This could be a test. Multiple choice: A, B, or C.
You get a text message. You barely know how to use the feature, owning not only a dumb phone, but a keyboardless one. The message has only this text: “Response?”
The picture to be responded to is a tattoo, which is actually text, too: “Il buono, il brutto, il cattivo.” Whose tattoo is it? The message is from your son, but the arm couldn’t be his; he just turned eighteen, doesn’t speak Italian, and is squeamish around needles.
You don’t speak Italian, either, so you plug the words into Google and read: “The Good, the Bad, and the Ugly.” A Sergio Leone film you’ve watched with your son, one of his favorites. Now you know the arm is his, but you text him back anyway, because you have to say something: “You got a tattoo?”
The words appear almost immediately, his thumbs so much faster than yours:
“Possibly.”
Your stomach starts to ache. You want to ask: Does it hurt? You can almost feel the pricks on your own skin. You want to ask why. You want to say: Are you OK? You try to think of all the things he could have done that are more dangerous, more permanent, more painful. You tell yourself you’re glad he wanted to show you.
Finally, you write back: “If you like it, I like it, too.”
“I know you must be freaking out, but I appreciate that you’re trying to act cool,” he texts. How does he know you so well? Maybe he can almost feel your stomach clench the way you can almost feel his skin prick.
“I freaked out for five minutes but now I’m cool,” you text.
“U da best,” he responds. “Love you.”
“Love you back,” you write. And you do. Of that you’re sure.

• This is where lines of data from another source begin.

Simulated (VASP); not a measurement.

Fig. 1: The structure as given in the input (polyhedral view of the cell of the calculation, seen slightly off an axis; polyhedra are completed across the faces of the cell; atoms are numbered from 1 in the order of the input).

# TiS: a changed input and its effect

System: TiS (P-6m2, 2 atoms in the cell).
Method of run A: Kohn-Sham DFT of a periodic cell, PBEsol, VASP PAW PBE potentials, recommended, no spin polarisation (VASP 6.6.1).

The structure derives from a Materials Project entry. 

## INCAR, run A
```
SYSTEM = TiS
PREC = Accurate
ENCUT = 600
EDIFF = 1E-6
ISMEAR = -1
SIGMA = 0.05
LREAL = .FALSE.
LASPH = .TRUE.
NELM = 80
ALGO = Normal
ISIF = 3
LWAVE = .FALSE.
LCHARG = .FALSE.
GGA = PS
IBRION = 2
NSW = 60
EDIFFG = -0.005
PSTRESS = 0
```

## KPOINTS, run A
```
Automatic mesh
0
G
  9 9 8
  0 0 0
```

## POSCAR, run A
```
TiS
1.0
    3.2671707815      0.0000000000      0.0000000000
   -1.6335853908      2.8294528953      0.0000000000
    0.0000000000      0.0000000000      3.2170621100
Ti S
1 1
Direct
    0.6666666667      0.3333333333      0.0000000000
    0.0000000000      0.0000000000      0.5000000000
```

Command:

You remember being eighteen, when you vowed to always remember what it was like to be eighteen. But have you?
Possibly.
You wish you could take a phone picture of this rite of passage, this getting-under-your-skin rebellion that ended with a love note. You wish you could text it to all your friends who have parented eighteen-year-olds or been eighteen themselves, so they could tell you if you guessed the right answer to this test. You would send a picture of this milestone, or write a blog post about it, with this text at the end: “Response?”